Finasteride was there for the taking, but it had deeply entrenched associations with a host of unsexy things: emasculation, aging, infomercials, and even the president of the United States. (Sample headline from the past year: “Why I Would Never Take Propecia, President Trump’s Hair Growth Drug.”) As Gutentag and Karagas set about launching Keeps, a subscription service with finasteride- and minoxidil-based products, they knew they would have to reframe hair loss as a normal, preventable issue for young men, rather than a shameful inevitability for the middle aged. They needed, says Gutentag, a brand “that would resonate and be approachable to the average guy.”

If Keeps had launched a decade ago, its founders might have had to solve these problems in-house–or through a traditional advertising campaign. Instead, they tapped Red Antler, an 85-person company with a hyperfluid set of capabilities that all fall under the umbrella of “branding agency.” Founded by JB Osborne, Emily Heyward, and Simon Endres–former advertising professionals with experience at agencies like Saatchi & Saatchi and J. Walter Thompson–Red Antler helps entrepreneurs build identities for their nascent companies.
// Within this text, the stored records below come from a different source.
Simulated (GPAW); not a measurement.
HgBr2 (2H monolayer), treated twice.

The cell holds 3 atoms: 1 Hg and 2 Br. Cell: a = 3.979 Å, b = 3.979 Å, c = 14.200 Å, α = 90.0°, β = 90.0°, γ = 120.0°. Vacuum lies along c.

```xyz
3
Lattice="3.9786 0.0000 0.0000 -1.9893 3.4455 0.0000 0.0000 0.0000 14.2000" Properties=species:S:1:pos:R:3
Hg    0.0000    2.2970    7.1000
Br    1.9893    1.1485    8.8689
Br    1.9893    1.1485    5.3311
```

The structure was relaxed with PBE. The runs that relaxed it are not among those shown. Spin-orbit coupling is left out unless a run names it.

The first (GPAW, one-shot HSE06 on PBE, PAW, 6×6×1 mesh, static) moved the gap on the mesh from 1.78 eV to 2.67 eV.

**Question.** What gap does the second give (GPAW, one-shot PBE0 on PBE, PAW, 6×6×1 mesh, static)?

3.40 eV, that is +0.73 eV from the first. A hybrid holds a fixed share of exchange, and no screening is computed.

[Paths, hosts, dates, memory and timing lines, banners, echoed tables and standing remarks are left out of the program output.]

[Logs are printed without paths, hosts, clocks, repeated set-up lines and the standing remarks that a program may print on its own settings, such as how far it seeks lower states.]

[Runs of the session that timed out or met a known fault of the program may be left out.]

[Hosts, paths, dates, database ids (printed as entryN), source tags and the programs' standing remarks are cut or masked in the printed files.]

Though this sort of brand-first approach is becoming commonplace today, even into the mid-aughts the notion of brand was often an afterthought, something to be developed as a company grew. But as supply chains and venture capital have become more accessible, entrepreneurs have flooded into consumer goods. More competition means more companies needing a point of differentiation. “There used to be a much higher barrier to entry,” Heyward says. “Now there are at least three businesses in any category launching at the same time.” (Keeps rival Hims, for example, debuted in November.) Meanwhile, the rise of social media has multiplied the ways that brands are expected to interact with consumers: One potent and expensive billboard ad or TV commercial will no longer suffice.